ANU The Australian National University



____________________________________________________

[ANU] [DCS] [COMP2100/2500] [Description] [Schedule] [Lectures] [Labs] [Homework] [Assignments] [COMP2500] [Assessment] [PSP] [Java] [Reading] [Help]

____________________________________________________

COMP2100/2500
Assignment 1 Hints and FAQ

Hints

Tuesday 5th April: Today I did most of the assignment. I came across a funny error in the starting code. The part that is supposed to replace some common entities with the appropriate characters doesn't work. This is easy to fix, so you might as well.

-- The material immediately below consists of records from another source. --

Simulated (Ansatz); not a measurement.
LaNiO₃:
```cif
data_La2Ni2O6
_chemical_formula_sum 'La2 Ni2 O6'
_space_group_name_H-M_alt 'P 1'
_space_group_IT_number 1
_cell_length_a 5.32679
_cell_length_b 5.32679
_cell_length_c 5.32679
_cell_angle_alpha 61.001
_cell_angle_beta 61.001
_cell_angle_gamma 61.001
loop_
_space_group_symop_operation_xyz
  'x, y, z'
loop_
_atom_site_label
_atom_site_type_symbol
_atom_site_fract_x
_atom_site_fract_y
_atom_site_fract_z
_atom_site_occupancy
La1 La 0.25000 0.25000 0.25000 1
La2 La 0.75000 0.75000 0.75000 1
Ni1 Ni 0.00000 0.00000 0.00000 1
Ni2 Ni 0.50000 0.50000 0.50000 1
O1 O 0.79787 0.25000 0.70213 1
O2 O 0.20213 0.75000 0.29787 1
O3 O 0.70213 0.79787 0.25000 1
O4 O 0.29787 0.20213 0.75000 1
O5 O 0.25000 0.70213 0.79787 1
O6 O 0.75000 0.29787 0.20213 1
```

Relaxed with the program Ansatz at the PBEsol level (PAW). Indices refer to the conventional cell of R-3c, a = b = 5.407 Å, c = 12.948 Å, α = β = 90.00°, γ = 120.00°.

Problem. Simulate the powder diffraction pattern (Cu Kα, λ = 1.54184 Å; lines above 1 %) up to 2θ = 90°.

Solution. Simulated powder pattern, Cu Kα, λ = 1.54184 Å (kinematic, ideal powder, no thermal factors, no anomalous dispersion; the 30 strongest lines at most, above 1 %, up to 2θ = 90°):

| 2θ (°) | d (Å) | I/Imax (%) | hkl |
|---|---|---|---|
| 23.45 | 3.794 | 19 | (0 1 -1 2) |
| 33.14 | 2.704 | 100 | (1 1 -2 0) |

The code in the static block in class TextRenderer that sets up the lookup table is wrong. It has the keys and corresponding values in the wrong order. As a result, no entities ever get replaced. The way to fix this, if you want to, is to reverse the order of the arguments in each call to entities.put(). That block of code should look like this when you're finished:

entities.put("&lt;", "<");
entities.put("&gt;", ">");
entities.put("&amp;", "&");
entities.put("&apos;", "'");
entities.put("&quot;", """);
entities.put("\u0194\u0169", "\u0169"); // Copyright symbol

How did this happen? Because the code was translated from Eiffel, and the Eiffel equivalent of a Java HashTable is a DICTIONARY. The put method for an Eiffel DICTIONARY takes its arguments in the order value, key, but the add method for a Java HashTable takes them in the order key, value.

The last line (for the copyright symbol) still doesn't work, but that's probably OK. We should really remove that line and look at the text files our system produces with UTF-8 character interpretation turned on. When you do that there's no need to substitute for the copyright symbol or any of the other multibyte characters that appear (fancy quote marks etc).


Frequently Asked Questions

If you have a question about the assignment, send it to comp2100@cs.anu.edu.au. I will answer it (but not always immediately) and if I think the answer might be useful to other students, I'll post the question and answer here.

  1. When I try to run your build or oops commands, I get a message about “permission denied”. What am I doing wrong?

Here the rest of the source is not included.